Like the Duvernay gas plant that Crescent Point recently picked up from Paramount, who picked it up from Trilogy, or Whitecaps’ Utikuma gas plant they recently picked up from XTO Canada, which XTO received when they bought Celtic Exploration. All the built infrastructure is still on the map, whether the current operator was the one that sanctioned it.
All the batteries, pipe, and plants that Seven Gen built are still in ARC, same goes with Jupiter and Tourmaline. Journey and Tamarack both operate old Penn West infrastructure, and in the oil sands, Laricina’s remains can be found in CNRL, Petro Canada in Suncor, Renaissance in Husky, now part of Cenovus, and, Petrobank is, wherever that ended up — the point is majority of that infrastructure that we built, remains today.

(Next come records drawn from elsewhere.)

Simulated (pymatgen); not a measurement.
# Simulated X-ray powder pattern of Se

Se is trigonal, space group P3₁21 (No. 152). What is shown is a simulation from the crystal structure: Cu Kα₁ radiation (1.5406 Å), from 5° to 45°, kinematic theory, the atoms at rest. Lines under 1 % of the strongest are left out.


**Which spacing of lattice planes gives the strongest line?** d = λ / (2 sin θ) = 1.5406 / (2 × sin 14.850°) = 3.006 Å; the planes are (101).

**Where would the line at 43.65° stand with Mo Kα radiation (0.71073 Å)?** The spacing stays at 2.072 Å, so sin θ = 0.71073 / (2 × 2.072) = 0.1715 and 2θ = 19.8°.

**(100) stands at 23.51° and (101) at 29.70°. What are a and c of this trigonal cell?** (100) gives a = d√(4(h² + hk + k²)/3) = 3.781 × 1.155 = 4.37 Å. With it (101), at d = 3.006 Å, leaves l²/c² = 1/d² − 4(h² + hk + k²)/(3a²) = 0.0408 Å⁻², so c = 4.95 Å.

It’d be tough to make the argument that when short-cycle shale took hold in the 2010’s that long-cycle investment remained the same, that’s not what I’m opining, in fact, long-cycle needs to make a resurgence, though perhaps in the same breath, this “underinvestment” theme is kind of played out. Maybe there was an over-investment of sorts in 2010 through 2014 that allowed us to continue to grow with less capital through the trough of the cycle. Our F&D and DD&A exercises above would serve to validate that theory — as people welcomed in $100/bbl prices in the 2010s, they brought their long-cycle reserves online, reserves that would produce for the next decade with very little capital commitment (that’s the greatness of a long cycle project, high upfront capital, lower sustaining costs).
While the retort may be “exploration spending is way down”, I would suggest that, perhaps the reasoning is two-fold. While from 2000 to 2015, exploration capital as percent of total capital fell from 20% to 10% — exploration holes that came up dry fell from 80% in the 90s to ~40% in the 2010s, while 3D seismic technology was developed and implemented as we were leaving the 90s. We got better at exploration — that is a good thing. While we were exploring less, exploration was also yielding (relatively) less. Global discovered recoverable liquids grew just 8% between the 80s and the 2010s, and it wasn’t until the flock to the Permian that we really added a significant liquids discovery.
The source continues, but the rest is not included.